Compiler Design : 1
Before we start on designing a compiler, a genuine question that would come to mind would be wtf is even a compiler?, to understand that lets start with the question what is an interpreter?
1. Understanding the Machine and the Need for Interpreters
Consider a machine , machine is a very vague term so we have to describe what do i even mean by a “machine”, for our understanding of this module we would define our machine to be a Turing Machine, so essentially a machine that can compute a set of instructions. I am going to call these instructions a “low level instruction”. so any “program” with “low level instructions” can execute on the machine,
However, programming directly in low-level instructions is difficult and hard for humans to understand. To address this, high-level instructions and high-level programming languages were invented.

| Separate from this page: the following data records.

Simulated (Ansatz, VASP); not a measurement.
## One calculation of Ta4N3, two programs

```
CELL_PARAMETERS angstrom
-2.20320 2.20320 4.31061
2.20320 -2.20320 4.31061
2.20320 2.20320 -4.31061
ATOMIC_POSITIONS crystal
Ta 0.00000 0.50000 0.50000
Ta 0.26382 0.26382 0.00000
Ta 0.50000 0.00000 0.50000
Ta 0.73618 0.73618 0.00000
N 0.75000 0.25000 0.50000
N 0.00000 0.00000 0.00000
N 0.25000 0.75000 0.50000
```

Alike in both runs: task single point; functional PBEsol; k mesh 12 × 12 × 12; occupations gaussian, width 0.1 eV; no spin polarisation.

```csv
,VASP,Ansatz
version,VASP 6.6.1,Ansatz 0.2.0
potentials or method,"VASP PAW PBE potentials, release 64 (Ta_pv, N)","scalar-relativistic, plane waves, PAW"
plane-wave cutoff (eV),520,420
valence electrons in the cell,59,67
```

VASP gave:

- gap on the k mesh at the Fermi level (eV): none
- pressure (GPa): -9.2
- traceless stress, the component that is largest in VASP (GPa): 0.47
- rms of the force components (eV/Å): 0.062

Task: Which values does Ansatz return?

A program written in high-level instructions cannot be directly executed on a low-level machine. This necessitates something in the middle: the interpreter.
The interpreter itself is a program that needs to be implemented using the low-level instructions of the underlying machine so that it can execute. The interpreter’s role is to take a high-level program and execute its instructions.
How an Interpreter Works:
An interpreter typically fetches the next instruction from the IR, interprets it, executes it, and then moves to the next instruction. During execution, the interpreter takes two inputs:
- The program with high-level instructions.
- Input data required for the program to execute.
As it executes, the interpreter generates output, which could be printing to the screen, sending commands to a printer, or any other form of result.
2. Functional Representation of an Interpreter
Functionally, we can think of an interpreter as a function that takes two arguments: a program (in high-level instructions) and data, and produces an output.
This can be staged (or curried) such that the interpreter first takes the program and returns a new function. This returned function then takes the data and produces the output.
This staged representation is useful because the same program is often executed on different sets of data.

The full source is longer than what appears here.